Throwback Thursday: The Holy Family and Families Today
On the Church’s liturgical calendar, the first Sunday after Christmas is dedicated to the Holy Family – Jesus, Mary and Joseph. As we celebrate this day, we also reflect on how the family of our Lord reveals God’s plan for all families.
“To understand the family today,” said Pope Francis on the eve of the 2015 Synod on the Family, we need to enter “into the mystery of the family of Nazareth, into its quiet daily life, not unlike that of most families, with their problems and their simple joys, a life marked by serene patience amid adversity, respect for others, a humility which is freeing and which flowers in service, a life of fraternity rooted in the sense that we are all members of one body” (see also Amoris Laetitia, 65-66).
The family of Nazareth helps families of today rediscover the vocation of the family – every family – to reveal and communicate life and love in communion with the Lord. Like Mary and Joseph, families have a mission to welcome Jesus into their homes and lives, to “listen to him, speak with him, take care of him, protect him and grow with him, and in this way improve the world,” Pope Francis said in December 2014 to begin a series of talks on the family at his weekly audiences.
Today’s mothers, he added, can learn from Mary’s care for her Son, while fathers can benefit “from the example of Joseph, a righteous man, who dedicated his life to supporting and protecting the Child and his wife – his family – in difficult times.” Meanwhile, young people can learn from the young Jesus in his “reading of the Scriptures, in praying the Psalms and in so many other customs of daily life,” including working with Joseph at his trade and his obedience to his parents.

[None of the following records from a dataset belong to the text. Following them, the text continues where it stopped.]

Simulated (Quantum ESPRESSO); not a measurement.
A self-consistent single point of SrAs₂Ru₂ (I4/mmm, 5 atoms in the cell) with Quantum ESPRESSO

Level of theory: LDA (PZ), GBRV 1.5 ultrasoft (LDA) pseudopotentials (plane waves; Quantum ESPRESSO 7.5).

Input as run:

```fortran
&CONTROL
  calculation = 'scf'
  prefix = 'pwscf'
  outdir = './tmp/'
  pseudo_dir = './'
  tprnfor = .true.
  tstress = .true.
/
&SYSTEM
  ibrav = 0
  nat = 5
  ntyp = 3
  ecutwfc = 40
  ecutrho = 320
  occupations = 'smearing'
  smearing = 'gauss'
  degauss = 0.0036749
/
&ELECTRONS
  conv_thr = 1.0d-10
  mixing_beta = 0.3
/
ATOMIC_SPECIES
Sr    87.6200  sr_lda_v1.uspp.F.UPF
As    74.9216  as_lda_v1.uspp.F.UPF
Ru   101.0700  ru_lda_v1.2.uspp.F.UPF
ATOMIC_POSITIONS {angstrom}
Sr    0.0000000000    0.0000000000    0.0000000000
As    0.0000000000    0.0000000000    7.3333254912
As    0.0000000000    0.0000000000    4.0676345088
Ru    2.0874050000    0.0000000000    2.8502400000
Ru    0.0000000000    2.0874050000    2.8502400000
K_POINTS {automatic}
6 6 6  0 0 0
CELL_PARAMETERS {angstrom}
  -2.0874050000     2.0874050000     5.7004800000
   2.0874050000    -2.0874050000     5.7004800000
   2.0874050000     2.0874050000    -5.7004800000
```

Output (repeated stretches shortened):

When challenges arise, the Lord’s presence helps families endure, just as when Herod sought to kill the newborn Christ and the Holy Family went to Egypt as instructed by an angel. During his visit to our local Saint Patrick Church in September 2015, the Pope also spoke of how Joseph was strengthened by his profound faith in God during the difficulties in his life, such as when he and Mary found there was no room for them in the inn at Bethlehem.
In the frantic urgency of a mother about to give birth with seemingly no place to stay, “Faith gave Joseph the power to find light just at the moment when everything seemed dark. Faith sustained him amid the troubles of life,” said our Holy Father. “As it did for Joseph, faith makes us open to the quiet presence of God at every moment of our lives, in every person and in every situation.” Divine providence would have Jesus born in a stable, expressing his solidarity with the lowly and identifying “with all those who suffer, who weep, who suffer any kind of injustice.”
The Lord did not enter into the world by descending in majesty on a cloud. He came as part of a family in humility. He entrusted himself and his plan of salvation to the care of a human family, the family of Joseph and Mary, and “he could do this because that family was a family with a heart open to love, a family whose doors were open,” explained Pope Francis at the 2015 World Meeting of Families in Philadelphia.
When God came “knocking,” when he sent his angel to Mary and then Joseph, each of them opened the doors of their hearts. God knocks on the doors of today’s families as well. He comes calling because he wants to enter into their lives, just as Jesus entered into the lives of Mary and Joseph. He wants to give them his love so that they can be “families that are united, families that love, families that bring up their children, educating them and helping them to grow, families which build a society of goodness, truth and beauty,” said Pope Francis.
As we proceed on our pilgrim journey, God calls married couples and their children in a special way to walk a well-marked path, which he created to be their road to heaven. They do not walk alone, and they do not go forward in the dark. They are accompanied by Joseph and Mary and their son Jesus, who is also the Son of God, and they walk in the light of the Gospel.
The Holy Family of Nazareth shows families how to be holy and how to help others be holy. The witness of families who answer God’s call, who open the doors of their hearts, reaches far beyond the walls of their home. This witness speaks the Gospel by their example to their extended family, to neighbors, to friends, to schoolmates, to everyone. It brings Christ to the world.